I use MSSQL MS for most administrative tasks on SQL Server 2008 R2 databases, but I find using Access (via an ADP, not linked tables) to view and edit raw table data to be much more efficient. (This is for sysadmin use only, of course, user access is via a web app, and the tables in question are relatively small, maybe a few thousand rows.)
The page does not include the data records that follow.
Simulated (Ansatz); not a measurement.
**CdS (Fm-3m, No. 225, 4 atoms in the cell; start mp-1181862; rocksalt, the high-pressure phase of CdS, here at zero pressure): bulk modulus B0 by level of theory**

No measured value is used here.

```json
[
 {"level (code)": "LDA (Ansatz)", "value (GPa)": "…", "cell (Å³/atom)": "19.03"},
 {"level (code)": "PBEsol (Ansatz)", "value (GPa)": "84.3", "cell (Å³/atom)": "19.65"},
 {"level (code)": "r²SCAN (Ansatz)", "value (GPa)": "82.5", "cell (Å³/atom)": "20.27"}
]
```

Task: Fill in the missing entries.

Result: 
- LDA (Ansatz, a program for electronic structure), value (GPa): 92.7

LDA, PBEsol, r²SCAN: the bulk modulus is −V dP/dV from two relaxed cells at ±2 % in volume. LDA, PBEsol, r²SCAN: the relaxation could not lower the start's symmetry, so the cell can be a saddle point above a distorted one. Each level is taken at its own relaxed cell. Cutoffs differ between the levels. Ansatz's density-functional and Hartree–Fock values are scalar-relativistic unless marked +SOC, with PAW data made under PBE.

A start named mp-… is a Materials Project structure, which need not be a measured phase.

However, since switching to Access 2010, performance tanked when filtering and sorting tables in an ADP, and watching it via Profiler, I know why -- Access is not only not preparing a WHERE clause for MSSQL to implement the filters, it is asking for the raw table multiple times, regardless which filters are in place. In other words, it does something like this:
SET ROWCOUNT 10000
SELECT "dbo"."MYTABLE".* FROM "dbo"."MYTABLE"
SET ROWCOUNT 0
SELECT "dbo"."MYTABLE".* FROM "dbo"."MYTABLE"
SET ROWCOUNT 10000
SELECT "dbo"."MYTABLE".* FROM "dbo"."MYTABLE"
SET ROWCOUNT 0
SELECT "dbo"."MYTABLE".* FROM "dbo"."MYTABLE"
(I left out a few extra statements where it is reading extended column properties.)
What the heck is Access doing here, and how can I make it use SQL Server to perform the filtering and sorting, and to not make multiple trips every time the table filters are changed?